Fortunately, it's very easy to write a few hundred words on this record, because it does produce rather a lot of visceral emotion. The previous sentence, however, will be the last time I use any variation of the word 'fortunate' in reference to "Results May Vary", although I might use such terms as 'woeful', 'anaemic', and 'Oh god, why did I agree to listen to this? Put me out of my misery, please!' in reference to it.

Like the album title suggests, the results of listening to this record may indeed vary, perhaps you might roll your eyes at Durst's sloppy lyrics and boneheaded vocals. You might feel revulsion at the painfully predictable strong structures and stock-standard angst. You may start nervously laughing at the impotent rage of Fred Durst as he launches a clumsy verbal barrage at anything and everything. You may feel an intense desire to purchase a firearm and go shooting down at your local school as Durst launches the band headfirst into an absolutely woeful cover of The Who's Behind Blue Eyes, that sounds as flat as Calista Flockhart's chest.

Previous Bizkit albums did have the advantage of having the talented Wes Borland providing the guitar noise, while his stuff wasn't to my taste, at least he gave the music something interesting to listen to, something that made it worthwhile. However, with Borland presumably finally waking up to the fact that being associated with Fred Durst, quite possibly the worst frontman in rock for the past twenty years was damaging his credibility, he bailed. His replacement, Mike Smith, formerly of Snot, performs the actual guitar-playing adequately, but the loss of Borland seems to have hurt the band in another way. With Borland gone, Durst seems to be free to explore new musical ideas, but he utterly fails to come up with anything other than a horribly slapped-together mess. Gimme The Mic is almost a direct rip of Pass The Mic by The Beastie Boys, with a whole lot more profanity and none of the style. A couple of embarrassing emo-metal ballads bring to mind bands like Staind, only without any real saving graces, and as for the "Fight Club" references in the cover art... well... I don't even want to think about that again.

Perhaps the only saving grace that I had spending a couple of hours searching this record for anything good at all is that I didn't actually have to pay for it, and I'm compelled to give the CD back at some point. Also, now that I've had to listen through this nightmare, I'm sure to get something decent to review... right?
- Cianan Delahunty (0 comments)

Cianan's score: 0.6 (published on November 7, 2003)
I don't get this. I agree to join the Halo-17 team and become a music reviewer, and the very first review that gets handed to me by the boss is nothing other than Limp Bizkit's recent effort "Results May Vary". Perhaps this is some sort of bizarre initiation ritual that they have here, trying to test my mettle before they send me anything decent to listen to. Perhaps they?re just a sadistic lot, and want to watch me squirm by handing me something that none of them actually wanted to listen to themselves. Whatever their sinister motives are, I was handed a copy of this album, and they wanted it reviewed and rated within a week. Hard bunch, they are.
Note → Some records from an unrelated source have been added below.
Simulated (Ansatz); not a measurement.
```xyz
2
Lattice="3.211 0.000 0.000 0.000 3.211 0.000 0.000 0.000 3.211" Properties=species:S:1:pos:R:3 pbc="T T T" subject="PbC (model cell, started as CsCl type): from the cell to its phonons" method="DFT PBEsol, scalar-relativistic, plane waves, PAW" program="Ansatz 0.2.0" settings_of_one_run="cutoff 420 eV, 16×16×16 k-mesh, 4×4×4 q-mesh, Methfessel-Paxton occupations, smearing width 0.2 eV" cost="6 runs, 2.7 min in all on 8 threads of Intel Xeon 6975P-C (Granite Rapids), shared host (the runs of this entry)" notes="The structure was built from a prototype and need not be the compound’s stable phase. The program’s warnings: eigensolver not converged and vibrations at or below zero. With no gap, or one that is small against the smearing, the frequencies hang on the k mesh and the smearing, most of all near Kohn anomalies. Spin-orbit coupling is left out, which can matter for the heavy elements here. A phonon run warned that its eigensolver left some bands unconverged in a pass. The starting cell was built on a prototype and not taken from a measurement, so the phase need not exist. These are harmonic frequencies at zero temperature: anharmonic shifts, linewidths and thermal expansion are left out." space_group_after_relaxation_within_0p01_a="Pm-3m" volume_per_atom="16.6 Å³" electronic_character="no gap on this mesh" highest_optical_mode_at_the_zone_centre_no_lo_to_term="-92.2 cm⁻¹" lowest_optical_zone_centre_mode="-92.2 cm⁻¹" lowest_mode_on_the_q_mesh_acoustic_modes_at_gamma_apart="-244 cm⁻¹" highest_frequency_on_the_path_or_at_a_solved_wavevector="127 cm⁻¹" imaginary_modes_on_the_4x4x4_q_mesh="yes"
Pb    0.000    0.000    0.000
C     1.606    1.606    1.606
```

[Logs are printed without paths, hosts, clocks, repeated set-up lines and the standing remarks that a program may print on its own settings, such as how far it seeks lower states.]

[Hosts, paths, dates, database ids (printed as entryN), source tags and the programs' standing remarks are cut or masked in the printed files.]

Fortunately, it's very easy to write a few hundred words on this record, because it does produce rather a lot of visceral emotion. The previous sentence, however, will be the last time I use any variation of the word 'fortunate' in reference to "Results May Vary", although I might use such terms as 'woeful', 'anaemic', and 'Oh god, why did I agree to listen to this? Put me out of my misery, please!' in reference to it.

Like the album title suggests, the results of listening to this record may indeed vary, perhaps you might roll your eyes at Durst's sloppy lyrics and boneheaded vocals. You might feel revulsion at the painfully predictable strong structures and stock-standard angst. You may start nervously laughing at the impotent rage of Fred Durst as he launches a clumsy verbal barrage at anything and everything. You may feel an intense desire to purchase a firearm and go shooting down at your local school as Durst launches the band headfirst into an absolutely woeful cover of The Who's Behind Blue Eyes, that sounds as flat as Calista Flockhart's chest.

Previous Bizkit albums did have the advantage of having the talented Wes Borland providing the guitar noise, while his stuff wasn't to my taste, at least he gave the music something interesting to listen to, something that made it worthwhile. However, with Borland presumably finally waking up to the fact that being associated with Fred Durst, quite possibly the worst frontman in rock for the past twenty years was damaging his credibility, he bailed. His replacement, Mike Smith, formerly of Snot, performs the actual guitar-playing adequately, but the loss of Borland seems to have hurt the band in another way. With Borland gone, Durst seems to be free to explore new musical ideas, but he utterly fails to come up with anything other than a horribly slapped-together mess. Gimme The Mic is almost a direct rip of Pass The Mic by The Beastie Boys, with a whole lot more profanity and none of the style. A couple of embarrassing emo-metal ballads bring to mind bands like Staind, only without any real saving graces, and as for the "Fight Club" references in the cover art... well... I don't even want to think about that again.

Perhaps the only saving grace that I had spending a couple of hours searching this record for anything good at all is that I didn't actually have to pay for it, and I'm compelled to give the CD back at some point. Also, now that I've had to listen through this nightmare, I'm sure to get something decent to review... right?